Apps have become not just a core avenue for brands to grow their audiences and awareness, but also an important revenue driver. Perhaps the best-known example of app-boosted success is Starbucks; achieving a 26% jump in transactions after enabling customers to purchase drinks via mobile, as well as gaining a rich store of data for powering personalised marketing. But the number of brands seeing millions of downloads and healthy volumes of in-app sales keeps growing, including the likes of McDonald’s, Coca-Cola, Sephora, and IKEA.

Such apps have required huge investment to acquire users in the first place and solidify this channel as their preferred touchpoint. This tactic has proven so effective that many big brands have largely reoriented their businesses around them. In the case of Starbucks, higher coffee purchase rates among digitally engaged users have resulted in a digital engagement strategy where two out of three pillars are mobile app-focused.

Sustaining this success, however, may be about to get tougher. Committed to constantly enhancing the protection of user privacy, Apple unveiled significant changes to its privacy measures during WWDC 2023, which are set to have a sizable effect on developers and brands. In fact, close inspection of the finer details suggests the updates might matter even more to brands’ ability to engage with their customers than Google’s third-party cookie execution.

A brief blow-by-blow of Apple’s privacy clampdown

Spurred by rising consumer concern about the use of their personal data, Apple rewrote the rules of data collection in its iOS ecosystem. It began with App Tracking Transparency (ATT) in 2021, which blocked many tracking signals by default — including device IDs — unless users opted in via in-app prompts. Apple’s olive branch to advertisers was SKAdNetwork (SKAN), a framework and technology that provides ad measurement without requiring device IDs.

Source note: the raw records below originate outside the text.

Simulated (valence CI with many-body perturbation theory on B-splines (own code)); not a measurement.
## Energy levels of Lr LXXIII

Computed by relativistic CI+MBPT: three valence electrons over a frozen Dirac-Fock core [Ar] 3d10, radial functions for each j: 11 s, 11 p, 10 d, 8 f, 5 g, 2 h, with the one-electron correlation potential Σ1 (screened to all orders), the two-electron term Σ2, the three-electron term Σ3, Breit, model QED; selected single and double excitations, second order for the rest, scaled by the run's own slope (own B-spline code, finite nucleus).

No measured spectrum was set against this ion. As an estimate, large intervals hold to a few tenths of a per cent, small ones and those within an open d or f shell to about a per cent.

To say SKAN had a rocky launch is an understatement. Its first iteration was widely maligned, and it wasn’t until the SKAN 4.0 release in 2022 that developers and advertisers saw viable functionality for campaign measurement and optimisation. However, the data signals SKAN provides remain scarce, requiring platform-specific expertise to stitch together its patchwork of insights into something usable. Those who have been wrestling with Apple’s strict privacy initiatives for years are no doubt looking at Google’s Privacy Sandbox rollout with a sense of “been there, done that”.

At last year’s WWDC, SKAN 5.0 was announced with a landmark new feature: reengagement support. Exactly how this will work is still unclear, but the capacity to measure app ad click-throughs from users who have already downloaded apps — not just in-app conversions — will be a significant boost to attribution. Such insights may also inform future targeting strategies to bolster app use and revenues. Although, as of yet, the upgrade is not due to include tools for ensuring ads only reach existing users, or the ability to track post-install ad views.

While SKAN’s reengagement support is a welcome carrot for advertisers and app developers, WWDC also came with two hefty sticks: Privacy Manifests and required reason APIs, both of which are squarely aimed at putting an end to fingerprinting.

Apple has sent advertisers back to the drawing board

In short, Privacy Manifests are enforcement muscle for Apple’s ATT initiative. Where ATT implementation to date has made good progress in preventing device ID-based tracking, this new add-on is intended to tackle the probabilistic approaches many industry players have switched to in lieu of ATT consent, including fingerprinting.

According to Apple, Privacy Manifest files will help developers “to understand how third-party SDKs (software development kits) use data”. At the technical level, this will involve developers requesting details about the privacy practices of certain SDKs and any domains SDKs (or the app) connect to that run tracking, with information from various SDKs then bundled into one collective report developers can pass on when distributing their app.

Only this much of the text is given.